A tweet is done. A book done. A car done. A war over, done. A death done. What will you do about it?

Whatever you dislike or that makes you hurt, whenever you get it or it happens to you, is done; what will you do about it? What can you do with it?

What if you scroll on to a tweet that has a word you truly loathe? Will you utter, once again, “why’s she always say these things” or option-pick “I don’t like this tweet” or block or mute or just unfollow her? All options are on the table, right?

What if in the book you’re reading, a print book - so it’s very much done - you come across several, yes, from beginning to end, several, it becomes clear to you either the author is ignorant or deliberately faulting, several occurrences of a “glaring misspeak”? Will you dump the book? Go tweet about the errors? Go rant about them with like-minds? Write the author immediately, admonishing or shooting her down? See past these errors, still finish the book and be? Or dump it, dumping it and throwing it away? Again, you got all options.

Or, what about a car, say the new Lexus, you just hate the shape of? Why’d they do a new one anyways - the old was perfectly okay! Will you turn every hangout with your pals into a car talk just to have the opportunity to bash the new car? Or will you consider it done, let it be, let it go, and live like it never existed; no, even if your best friend chose no other car of the millions you prefer but this “lousy Lexus!”?

What to do when it’s done

Because we should make it a habit to never complain again, we should learn these two skills to use when we encounter a situation we cannot or should not do anything about.

When it’s done,

  1. Accept it and let it be, or
  2. Abandon it and move on.

Let’s come back to the examples we started our narrative with.

  1. For the tweet you hate, unfollow the account. Simple. You might tolerate them once or twice by unliking the tweet - letting Twitter do the work of filtering your timeline for you. But it’s best you follow only a few people you want to hear from and have peace. That’s a Twitter best-practice right there!

    Would you keep “friends” who make you hurt? Be sure, though, that the hurt, the loathing, is genuine.

  2. You’re not obligated to read any book, or really any material, cover to cover. Besides, a print book is very much done. If you were to talk to its author, maybe she’d correct herself in a new book or a new edition of the current one? Or maybe she had made her choice. Complaining won’t change the content of this one. Throw it away. Let it go, forget it, and move on - look, there’s a million more.

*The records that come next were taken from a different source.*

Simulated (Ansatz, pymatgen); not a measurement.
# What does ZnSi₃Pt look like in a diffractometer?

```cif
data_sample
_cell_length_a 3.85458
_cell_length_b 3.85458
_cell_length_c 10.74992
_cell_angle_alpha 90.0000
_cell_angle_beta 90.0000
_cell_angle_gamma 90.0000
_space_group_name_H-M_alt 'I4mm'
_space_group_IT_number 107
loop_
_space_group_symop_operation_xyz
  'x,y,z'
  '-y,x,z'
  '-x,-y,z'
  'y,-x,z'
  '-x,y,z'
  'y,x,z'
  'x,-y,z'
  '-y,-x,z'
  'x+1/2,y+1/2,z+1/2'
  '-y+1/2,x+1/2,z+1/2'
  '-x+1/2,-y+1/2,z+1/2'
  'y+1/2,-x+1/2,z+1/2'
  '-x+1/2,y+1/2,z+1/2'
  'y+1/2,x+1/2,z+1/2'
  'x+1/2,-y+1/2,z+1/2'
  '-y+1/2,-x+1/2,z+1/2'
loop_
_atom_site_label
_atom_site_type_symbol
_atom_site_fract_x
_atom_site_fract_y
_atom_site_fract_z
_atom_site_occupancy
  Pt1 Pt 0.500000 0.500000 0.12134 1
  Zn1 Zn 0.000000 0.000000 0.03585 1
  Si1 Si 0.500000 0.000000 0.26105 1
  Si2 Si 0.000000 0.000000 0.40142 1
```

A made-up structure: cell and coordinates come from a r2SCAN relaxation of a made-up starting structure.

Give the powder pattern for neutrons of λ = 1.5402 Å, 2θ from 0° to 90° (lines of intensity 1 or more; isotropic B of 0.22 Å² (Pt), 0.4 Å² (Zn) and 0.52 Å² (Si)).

  3. If anything was done by the time you saw it it is a car. Even some design flaws can’t be fixed on a recall, so that the manufacturer would usually start a refresh sometimes earlier than scheduled. Your hated car, if it’s that bad, would go down antiquity as a flawed piece of machinery. It is done.

    When it zooms past, look the other way. Or look hard at it and nod and smile and proudly declare “you got no hold on me, motor!” You might eventually appreciate it, you never know. But whether or not you do, accept it, let it go - never, not for a single moment, ever complain about it. It is done.

Everything is done

By the time it gets to you, everything is done. A piece of music, even an album of bad ones, is done. A government blunder, done. The noisy water dispenser you bought, done. A Netflix Original, done. Your new iPhone with a factory error you can’t return, done - you might live with it. The App of the Day that didn’t live up to its promises, done. You name it, and it’s done.

Everything is done.

You can either accept it, live with it, let it go, or abandon it completely and live like it never existed. The goal is to never complain again, to have true peace, live care free.